The world loves a young champion. Fresh, excitingly gifted practitioners of their chosen field have never failed to catch the imagination of the old and the not-so-old alike. Time tests these talents.
Somewhere along the way, the challenge of living up to the initial promise brings in pressure that is not easy to handle. Many crack, and only a few survive to perform to potential. Some, like Magnus Carlsen, redefine the word ‘prodigy’ as they progress at a phenomenal pace to attain stratospheric heights.
Carlsen, 22, learned to move chess pieces at the age of five, started seriously pursuing the cerebral sport only at eight, and became a Grandmaster at 13. A month before turning 19, the Norwegian crossed the magic rating of 2800, only the fifth man to do so.
He started the year 2010 as the youngest World No.1. In January 2013, Carlsen became the highest rated player ever by surpassing Garry Kasparov’s record of 2851, set in July 1991.

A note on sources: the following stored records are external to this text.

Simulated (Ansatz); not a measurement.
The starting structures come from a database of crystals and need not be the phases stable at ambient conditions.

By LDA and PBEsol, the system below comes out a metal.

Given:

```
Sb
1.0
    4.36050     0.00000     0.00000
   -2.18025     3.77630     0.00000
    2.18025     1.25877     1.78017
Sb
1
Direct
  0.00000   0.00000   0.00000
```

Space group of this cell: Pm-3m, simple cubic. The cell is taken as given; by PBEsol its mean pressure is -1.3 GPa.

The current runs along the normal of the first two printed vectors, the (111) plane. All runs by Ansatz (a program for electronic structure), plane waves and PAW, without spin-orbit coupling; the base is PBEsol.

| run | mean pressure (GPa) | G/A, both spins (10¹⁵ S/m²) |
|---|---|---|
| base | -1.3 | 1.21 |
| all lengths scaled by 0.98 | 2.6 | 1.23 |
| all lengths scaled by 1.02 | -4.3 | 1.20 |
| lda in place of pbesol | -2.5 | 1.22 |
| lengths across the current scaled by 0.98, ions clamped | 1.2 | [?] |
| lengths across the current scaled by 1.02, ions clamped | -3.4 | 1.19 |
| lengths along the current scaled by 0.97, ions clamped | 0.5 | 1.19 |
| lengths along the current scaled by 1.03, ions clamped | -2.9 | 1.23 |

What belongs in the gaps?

Continuing his irrepressible form, Carlsen won the Candidates championship, as expected, in London this year to emerge as the challenger to the 43-year-old World champion Viswanathan Anand. The much-awaited showdown in Chennai next month is being seen as a clash of generations and styles.
“Magnus is the result of a fine environment and a mindful family,” says Norwegian Grandmaster Simen Agdestein — who was the youngster’s chess trainer — in his book, Wonderboy published in August 2004, four months after Carlsen became a Grandmaster.
Extremely precocious
To illustrate the youngster’s amazing abilities to understand, analyse and recall, Agdestein reveals how, as a two-year-old, Carlsen could solve 50-piece puzzles, and at four, build advanced Lego models designed for 10-14 years olds.
At five, Carlsen knew by heart the area, population, flags and capitals of all the countries in the world.
Introduced to the game by father Henrik, a chess organiser in Norway, the five-year old did not show any great interest in chess to start off with. Henrik tried a bit more when Magnus was around seven, but the boy’s chess talents remained latent; football and skiing seemed to hold more appeal to him. He achieved a personal best of 21 metres in skii-jumping before he chose to “retire” at the age of 10.
Former World champion Mikhail Botvinnik once said: “Chess cannot be taught. One can only learn it.” It took Magnus time to enjoy the analytical challenges the sport offered. He finally began to sit by himself and move the pieces for hours in known and unknown patterns.
In July 1999, at the age of eight years and seven months, Magnus took part in his first tournament, the Norwegian championship, in Gausdal. In the youngest class, he scored 6.5 points from 13 rounds. By the end of the year, successive performances made it clear that he was no ordinary talent.
Agdestein, who knew Henrik, suggested that Magnus train with International Master Torbjorn Rindal Hansen, who was working off his obligatory military service by doing civil service at NTG, at a college for top athletes.
One of Viswanathan Anand’s victims during his victorious campaign in the 1987 World junior championship, Agdestein later took over as Magnus’s personal trainer.
With Magnus learning the basics and studying classical games, Agdestein ensured that the youngster refrained from using computer at this stage. His interest in chess now well entrenched, Magnus started playing in all age-group events, and reading chess books; Bent Larsen’s Find the Plan was the first book Magnus was made to read. It was a book that contained lots of diagrams that pose the challenge: Find the Plan. Young Magnus found this simple exercise very engaging.
The Carlsens consider the 2000 Norwegian championship for junior teams as Magnus’s breakthrough event. He scored 3.5 points off the top five juniors, and performed at a rating of 2000.
Like most children, Magnus, too, was enthusiastic about using computer as a tool to study chess.
He continued to achieve results and was clearly destined to reach greater heights.